Apache Hadoop

distributed data processing framework

Apache Hadoop is a collection of open-source software tools, that speeds up the processing of very large amounts of data by distributing it to multiple computers. Its core consists of:

  1. a storage part: Hadoop Distributed File System (HDFS). This abstracts away the distributed nature of storage so that data can be moved around the cluster of computers more easily.
  2. a processing part: Hadoop MapReduce (Hadoop's implementation of MapReduce). This is used to distribute and program transformations within the intended data processing pipeline.
    1. Map: The Map phase organises data into key:value pairs according to a user's pre-defined mapping, and
    2. Shuffle: a process called Shuffle uses those keys to sort and redistribute the data to nodes in the cluster so that similar data is stored together. This is known as Data Locality.
    3. Reduce: The Reduce phase then does the transformation on the values, perhaps just a mathematical operation like addition, now taking advantage of Data Locality to streamline that processing at each node, like specialisation in economics. It then brings that data back together and finally writes it back to HDFS.


The distributed nature of Hadoop means that processing:

  • can be done in parallel rather than only sequentially, waiting for one step to finish before another begins.
  • is far more fault tolerant and so the processing has higher availability.


HDFS is also used for other projects such as the Apache NoSQL Wide Column Store, Apache HBase.


Reading and writing to and from disk for each transformation means that Hadoop MapReduce is slower for most pipelines than Apache Spark which uses RAM rather than disk and also runs within the Hadoop ecosystem. Spark may cost more in terms of resources such as memory and CPU.

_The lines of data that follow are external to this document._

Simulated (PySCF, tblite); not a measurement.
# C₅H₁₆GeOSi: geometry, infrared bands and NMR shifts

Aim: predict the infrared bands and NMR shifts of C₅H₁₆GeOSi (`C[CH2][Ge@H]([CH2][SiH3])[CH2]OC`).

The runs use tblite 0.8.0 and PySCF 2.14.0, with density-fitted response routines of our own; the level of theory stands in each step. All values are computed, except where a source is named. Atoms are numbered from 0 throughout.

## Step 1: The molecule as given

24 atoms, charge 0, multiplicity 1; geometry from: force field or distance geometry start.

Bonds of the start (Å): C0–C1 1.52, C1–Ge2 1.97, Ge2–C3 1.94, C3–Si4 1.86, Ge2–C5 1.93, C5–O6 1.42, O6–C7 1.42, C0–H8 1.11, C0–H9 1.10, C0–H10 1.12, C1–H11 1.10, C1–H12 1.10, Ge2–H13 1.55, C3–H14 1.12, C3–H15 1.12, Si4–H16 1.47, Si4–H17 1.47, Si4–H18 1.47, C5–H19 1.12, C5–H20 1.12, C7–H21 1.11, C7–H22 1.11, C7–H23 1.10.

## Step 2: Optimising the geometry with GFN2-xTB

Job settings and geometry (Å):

Available to work alongside HDFS and Hadoop MapReduce are other Apache tools in the Hadoop ecosystem, such as:

  • YARN (Yet Another Resource Negotiator) which does the distributing.
  • Hive: a data warehousing tool which also translates your SQL queries into MapReduce or Spark jobs.
  • Pig, which make writing MapReduce programs easier than writing them in Python, C++ or Java directly.


As of 2013, Hadoop adoption had become widespread: more than half of the Fortune 50 companies used Hadoop.